And in a small room in a suite at swish London hotel Claridge’s he’s doing an excellent impression of a warm, intelligent human being. He’s also treating this star thing he’s on – he plays Bruce Banner/The Hulk in the mega movie Avengers Assemble – with the air of someone who realises how important being a film star is: he's just not interested.

Get him talking about making movies, though, and he gets very excited...

What part did Marvel comics play in your youth and which characters, if any, did you enjoy more than others?

I read a bunch of different comics when I was a kid. Me and my cousins would - I wasn’t a fanatic - but that was our form of entertainment on the weekends and we’d pass them around and trade them up. So it was DC, it was Batman, it was the Justice League, it was The Avengers, it was Captain America and invariably I was a big fan of the Hulk. And watched the TV show. And we played, we goofed around, we played those parts but I wasn’t an insane fan of the Hulk. And then later Wolverine and the X-men were cool to me. It’s been a part of my culture but not in a big way.

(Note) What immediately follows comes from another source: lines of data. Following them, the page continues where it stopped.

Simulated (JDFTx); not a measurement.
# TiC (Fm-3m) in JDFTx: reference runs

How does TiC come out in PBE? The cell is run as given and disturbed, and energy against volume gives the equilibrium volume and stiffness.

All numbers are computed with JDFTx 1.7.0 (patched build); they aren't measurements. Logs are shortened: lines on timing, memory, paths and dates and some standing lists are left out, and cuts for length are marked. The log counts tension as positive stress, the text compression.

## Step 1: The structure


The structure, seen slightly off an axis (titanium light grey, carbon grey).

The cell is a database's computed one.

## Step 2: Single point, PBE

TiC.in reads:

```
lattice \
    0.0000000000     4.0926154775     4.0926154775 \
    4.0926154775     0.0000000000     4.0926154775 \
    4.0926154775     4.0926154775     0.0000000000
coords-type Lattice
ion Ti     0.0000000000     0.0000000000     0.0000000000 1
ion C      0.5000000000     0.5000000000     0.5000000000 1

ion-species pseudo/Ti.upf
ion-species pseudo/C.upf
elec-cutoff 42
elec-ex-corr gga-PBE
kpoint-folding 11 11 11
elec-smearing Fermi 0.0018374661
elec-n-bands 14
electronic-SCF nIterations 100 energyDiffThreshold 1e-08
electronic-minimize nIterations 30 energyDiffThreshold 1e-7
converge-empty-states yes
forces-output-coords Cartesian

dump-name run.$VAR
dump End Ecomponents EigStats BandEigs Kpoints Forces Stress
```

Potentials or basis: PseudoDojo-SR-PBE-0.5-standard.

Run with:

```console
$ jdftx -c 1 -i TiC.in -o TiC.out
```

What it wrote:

Initially you said and were you a little bit reluctant to play Hulk because of the fans?

I didn’t really take into account how intensely opinionated the fans are even before you shoot a single frame of the film. And I did get my arse handed to me when it was announced that I was going to be taking over the part. It made a lot of people angry and they couldn’t possibly see why they would pick me for it. I never had a part so scrutinised before I even shot it. But I understood. There’s been great Bruce Banners. I respect those actors and admire them and I just see this as a continuation of the great work they did. And hope that it satisfies the veracious appetite of the people who love this character so much.

Given your body of work you could never imagine that you were going to be starring in a film where you’d be playing this scientific genius and his green alter ego?

No. I hadn’t imagined that... Yes it was a big surprise. I was happy to be asked to do it. And I hope they ask me to that dance again.

Is it a bit like returning to the ancient art of mime?

Our big fight scene I was doing in a green room... and so I was by myself doing the whole movie, doing all the Hulk stuff in a little green screen cube. So it was, you know, you had to use your imagination a lot. Oddly enough it matched very well with that ancient acting medium called theatre. And all the years that I’d spent doing that really kind of prepared my imagination in a way that I hadn’t expected to be beneficial doing the green screen stuff.

Green screen sounds fun in your case.

It was really challenging. Like it takes a lot of concentration because you had to put these things outside of you. It’s your imagination. So it was kind of fun. It got fun after I got used to looking like a total tool in the most unflattering suit they could possibly concoct for a vain, glorious creature like myself. After I got used to that I actually started to have some fun.

One would never imagine you playing the Hulk so what do you think Joss Whedon saw in you and offered you the role?

Well he knew my work. I’ve done some things that have a little bit edgier, harsher, darker qualities to them. I asked him, I was like, why me Joss? And he said, because I think you bring a sense of humour to this that I would really like to see even though there’s this world weariness about you and he’s like, I really want him to be an everyman, a common man. Even though he’s this brilliant scientist I really see him as an everyman. And I don’t know why. I tried to talk him out of it believe me.

As a person already involved in the independent film industry what’s your view on the so-called idea crisis in American films?

They found a way to make a lot of money and America is deeply enamoured of the idea of making a lot of money. No matter how you make it. But I don’t think there’s a crisis of ideas. I just think that for some reason the public wants more readily accessible material that is... sentimental to their youth in some way. It’s easier to market. People are much more forgiving just because they already have an understanding of the material they’re coming to see.

What we’re seeing also happening at the same time is this explosion of independent films that are really being reviewed much better and actually having financial successes although not as big. And so you see what I’ve seen since I started doing independent movies over the past 20 years now, is this kind of moving towards the middle.

The bigger movies are getting smaller; well, looking more like indie movies, and indie movies are looking more like big movies. And I hope there’s still a place for the independent picture. Every ten years they say independent movies are dead. And then of course some great independent comes and we have a whole renaissance.

Do you plan on directing another movie?

I am developing something. I would like to keep doing it, yes.

Can you tell us about it?

Quickly, it’s about an ex-porn star who is raising his 13-year-old son on his own after his ex-wife and his son are in a car accident and his wife dies. And it’s a very kind of, The Kids are Alright type of sensibility... And the kid’s very precocious and they’re living in a one room apartment in Beachwood looking for a home.